Select Committee on Foreign Affairs Minutes of Evidence


Examination of Witnesses (Questions 1520 - 1539)

TUESDAY 10 NOVEMBER 1998

MS ANN GRANT and MR CRAIG MURRAY

  1520.  Then why did you warn him so strongly that he must not do so?
  (Mr Murray)  I did not. He asked me what the legal position was with regard to a third party sending arms to Sierra Leone. I explained that for a third party to do that would be illegal in terms of international law and Tim Andrews read out the relevant part of the Security Council Resolution and I explained it. He then asked about himself supplying night vision equipment and I warned him he could not do it and I warned him strongly it was because it would be illegal. Plainly, if someone asks me whether they can do something and it is illegal, I have an absolute duty to warn them strongly and I do not quite see the problem with that.

  1521.  What you are saying, therefore, is that Mr Spicer did not reveal to you on that date that the contract existed. How is it, therefore, that Mr Penfold had a copy of that contract and that had not reached you?
  (Mr Murray)  You may recall that Mr Penfold denied that he had been given a copy of the contract by Mr Spicer at the meeting on 23 December. No, no copy of the contract and no news of the existence of the contract had reached me by 19 January.

  1522.  So you felt that the allegations that had been made way back in August were just spurious?
  (Mr Murray)  I had not personally seen those allegations. The first I saw of them was when I saw a letter from Lord Avebury which arrived on 5 February addressed to Ann Grant. Ann was currently out of the country so it came to me. I did not regard the allegation as spurious. It seemed to me that Lord Avebury's letter contained very very useful and pertinent information about a company on whom I had formed deep suspicions. I therefore immediately instructed that the information be passed on to the relevant criminal authorities.

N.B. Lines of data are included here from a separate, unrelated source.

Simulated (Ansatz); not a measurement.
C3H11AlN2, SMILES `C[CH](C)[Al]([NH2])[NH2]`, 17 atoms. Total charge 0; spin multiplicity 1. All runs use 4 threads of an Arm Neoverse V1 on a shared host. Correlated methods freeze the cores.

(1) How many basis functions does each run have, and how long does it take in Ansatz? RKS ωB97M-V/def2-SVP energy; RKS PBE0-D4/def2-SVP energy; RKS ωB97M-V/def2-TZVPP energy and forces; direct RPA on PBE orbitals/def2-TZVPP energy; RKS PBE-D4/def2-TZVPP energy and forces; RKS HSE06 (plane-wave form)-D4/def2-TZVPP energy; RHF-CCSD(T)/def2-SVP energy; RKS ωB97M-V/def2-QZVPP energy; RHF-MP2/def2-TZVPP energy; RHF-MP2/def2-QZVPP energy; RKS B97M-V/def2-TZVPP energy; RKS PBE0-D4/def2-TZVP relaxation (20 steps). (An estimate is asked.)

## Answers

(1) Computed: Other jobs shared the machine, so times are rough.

  1523.  But Mr Penfold says, in reply to Mr Rowlands in evidence, page 23, it is the first reply, "I told the officials exactly what I heard from President Kabbah, that President Kabbah was contemplating signing an agreement with a firm called Blackstone which in return for mining concessions was making available 10 million dollars to a company called Sandline." All the evidence we have received is suggesting that any contract of 10 million dollars must have been covering arms; it was not just going to be for tinned beans.
  (Mr Murray)  There are two points in answer to that question. The first is that the officials concerned, Tim Andrews and Lynda St Cooke, are both quite firm that nothing was told to them on 23 December of a contract between Kabbah and Sandline.

  1524.  So Mr Penfold is not telling the truth here, is he?
  (Mr Murray)  He appears not to have a memory which conforms with the memory of the two officials here.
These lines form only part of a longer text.